Faster Dedicated Servers
Posted by Andy Singleton on Tue, Sep 20, 2011 @ 08:38 AM
Assembla.com is now running on shiny new dedicated servers in Atlanta. We made the change on Saturday night. The new servers give us advantages in reliability, failover, and speed (2.5 times faster) compared with our previous configuration in a cloud datacenter.
We apologize for some problems that users experienced during the move. There may be some remaining configuration issues, but today we see that error rates in our logs have dropped to historic lows.
Reliability: We had downtime in the last year caused by problems with cloud storage. The new system has directly connected disks and it will not be vulnerable to problems with cloud networking or storage. I will analyze this aspect of cloud computing in a future article.
Failover: The new servers are “triple redundant”. (1) They have internally redundant power, disks, and networking. (2) Data is replicated in real time to a local twin failover server. (3) Data is also replicated to a disaster recovery system in a remote Amazon datacenter. We will continue our tradition of never losing data, and we will be able to make your data accessible under (dare I say it) almost any circumstance.

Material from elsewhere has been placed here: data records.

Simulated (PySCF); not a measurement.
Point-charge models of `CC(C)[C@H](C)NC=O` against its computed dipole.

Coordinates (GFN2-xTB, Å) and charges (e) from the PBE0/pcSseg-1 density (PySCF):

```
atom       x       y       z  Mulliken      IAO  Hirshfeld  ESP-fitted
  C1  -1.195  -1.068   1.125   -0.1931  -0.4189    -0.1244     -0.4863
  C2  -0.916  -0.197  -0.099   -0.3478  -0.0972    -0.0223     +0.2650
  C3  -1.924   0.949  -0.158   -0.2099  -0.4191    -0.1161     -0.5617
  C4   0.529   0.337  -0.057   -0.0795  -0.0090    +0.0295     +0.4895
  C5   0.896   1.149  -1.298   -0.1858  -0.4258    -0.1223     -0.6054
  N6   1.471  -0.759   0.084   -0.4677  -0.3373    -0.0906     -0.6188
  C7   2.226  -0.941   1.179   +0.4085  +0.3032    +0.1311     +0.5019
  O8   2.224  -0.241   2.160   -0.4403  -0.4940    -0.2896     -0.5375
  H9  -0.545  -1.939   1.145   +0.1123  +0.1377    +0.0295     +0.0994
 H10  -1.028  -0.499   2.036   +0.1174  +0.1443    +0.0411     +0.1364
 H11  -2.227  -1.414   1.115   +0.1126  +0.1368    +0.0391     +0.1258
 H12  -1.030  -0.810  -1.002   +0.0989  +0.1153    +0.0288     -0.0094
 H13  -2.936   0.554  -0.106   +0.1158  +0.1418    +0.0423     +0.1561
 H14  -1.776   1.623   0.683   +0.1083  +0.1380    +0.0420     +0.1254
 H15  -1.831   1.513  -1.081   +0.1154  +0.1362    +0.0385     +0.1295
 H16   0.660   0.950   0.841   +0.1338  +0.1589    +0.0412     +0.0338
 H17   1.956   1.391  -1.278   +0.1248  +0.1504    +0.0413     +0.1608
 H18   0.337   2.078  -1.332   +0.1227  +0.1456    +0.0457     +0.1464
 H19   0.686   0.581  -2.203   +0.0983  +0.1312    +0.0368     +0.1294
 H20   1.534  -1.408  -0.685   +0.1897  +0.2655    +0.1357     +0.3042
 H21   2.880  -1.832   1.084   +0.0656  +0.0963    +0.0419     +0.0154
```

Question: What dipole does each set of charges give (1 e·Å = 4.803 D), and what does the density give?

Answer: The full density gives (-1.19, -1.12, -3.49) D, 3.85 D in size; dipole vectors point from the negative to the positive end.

Speed: This turned out to be a big win. I am amazed at the difference in performance between today and last Friday. The new servers are 2.5 times faster, with response times about 40% of the old response times. For users that are not in North America, we will make further improvements in the next month by deploying a CDN.
THERE WERE PROBLEMS. I apologize for glitches that affected our users. This move was supposed to be transparent for users, and we were able to do it without shutting down the site at any time. However, as the configurations and locations changed over the past three weeks, we had problems that affected users in various ways. At one point, the system was not correctly creating new repositories or importing repositories. Some repository operations saw network errors. Some git users could not log in or saw “repository not found”. Some FTP deploys failed. We had problems immediately after announcing that the new Subversion servers were "more reliable". It's true that the servers are more reliable, but the services running on them needed improved configurations. In most cases, we fixed the problems within 12 hours.
For those of you who are curious, here is what we did:
Data migration: We copied the data over the network. This took many weeks. In general, SaaS vendors have to cope with the trend (Landry’s law) of data storage growing faster than the network’s capacity to move that data.
Data replication: Then, we set our various systems to replicate data to the new servers, so that it would stay current in real time.
Proxying: We were able to move things around without affecting users (mostly) through the magic of HAProxy. This is a proxy for HTTP and database traffic (and even other types of network requests) that that can be switched to send requests to different locations.
Subversion repository move: We moved Subversion repositories first, because they were the most vulnerable to cloud storage problems. I announced this move a few weeks ago. We actually switched them one at a time with a lookup table in our front-end proxies.
Git and Mercurial repository move: Next, we moved the git and mercurial repositories. The move was smooth, but they went into a new, more scalable configuration with front-end proxies, and this had a few glitches.
Switch the other systems (Db, app, queue, etc.): With replication running, and all application servers configured, we used the proxy servers to send Web traffic to the new servers. That part was smooth.